I want to thank friends and family who came out of their comfort zone and made the trip to Bexhill last weekend and are coming to Battle Church on Saturday October 8 to experience this emotional true story called PUSH.

De La Warr auditorium door to the opera PUSH
De La Warr auditorium door to the opera PUSH

The aftermath of a high is usually a low but after the performances on Saturday October 1, at De La Warr, the following day I still felt uplifted by the music and sentiment of this extraordinary tale told by us, a community group, with the help of a few professionals in the choir and two wonderful soloists. James Newby, who has been singing with the Glyndebourne Festival Chorus, was Simon Gronowski, the 10 year old boy, now 84, who survived the train to Auschwitz, and Tereza Gevorgyan  played his sister (in the past one of her performances was Norma in Don Pasquale for Glyndebourne touring opera).
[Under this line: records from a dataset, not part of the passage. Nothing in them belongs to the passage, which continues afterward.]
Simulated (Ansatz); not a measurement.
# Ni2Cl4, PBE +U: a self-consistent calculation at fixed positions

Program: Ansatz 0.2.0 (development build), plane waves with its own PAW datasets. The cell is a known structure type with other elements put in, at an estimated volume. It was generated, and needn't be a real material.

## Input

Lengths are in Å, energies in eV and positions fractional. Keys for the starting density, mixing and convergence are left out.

Standing ovation for everyone involved in the performance
Standing ovation for everyone involved in the performance

We were told that in the afternoon and in the evening we had 450 in the audience each time. I can still feel the moments when Simon and his sister sing their story of being separated and they remember their mother staying on the train after pushing her son and telling him to run, the choir and orchestra silent, the air in the space was still as if no-one was breathing, very powerful. The same happened when Simon Gronowski as an adult meets the guard who admits he put him on the train to the concentration camp in 1943 and asks now for forgiveness as he is dying. The guard is played and sung by Mathew Stiff, expressing the guilt of what he did in the past.

Simon Gronowski - it was an honour to be part of telling telling his story
Simon Gronowski – it was an honour to be part of telling his story

Simon grants him that wish and says it is the only way to move forward. There were standing ovations at both performances for us, director, composer, orchestra and for Simon Gronowski who read a short speech about why he feels he needs to tell this story. He said:

“PUSH is the eighth miracle of my life. It is marvellous for opera and music lovers and it is helpful for the young generation who oppose barbarity for a better world of peace, democracy, tolerance and friendship between people. To be able to attend this opera in my lifetime is most incredible and moving.”

We are repeating PUSH on Saturday October 8 in St Mary’s church, Battle. It will be a semi-staged version because of lack of space. Personally I would like to say that, apart from being at the inception of the Kino in Lion Street, this is the most exciting and moving experience I have been part of in many years.

Sadly, when we look at the world news it seems that Simon’s wish for peace in some countries appears impossible.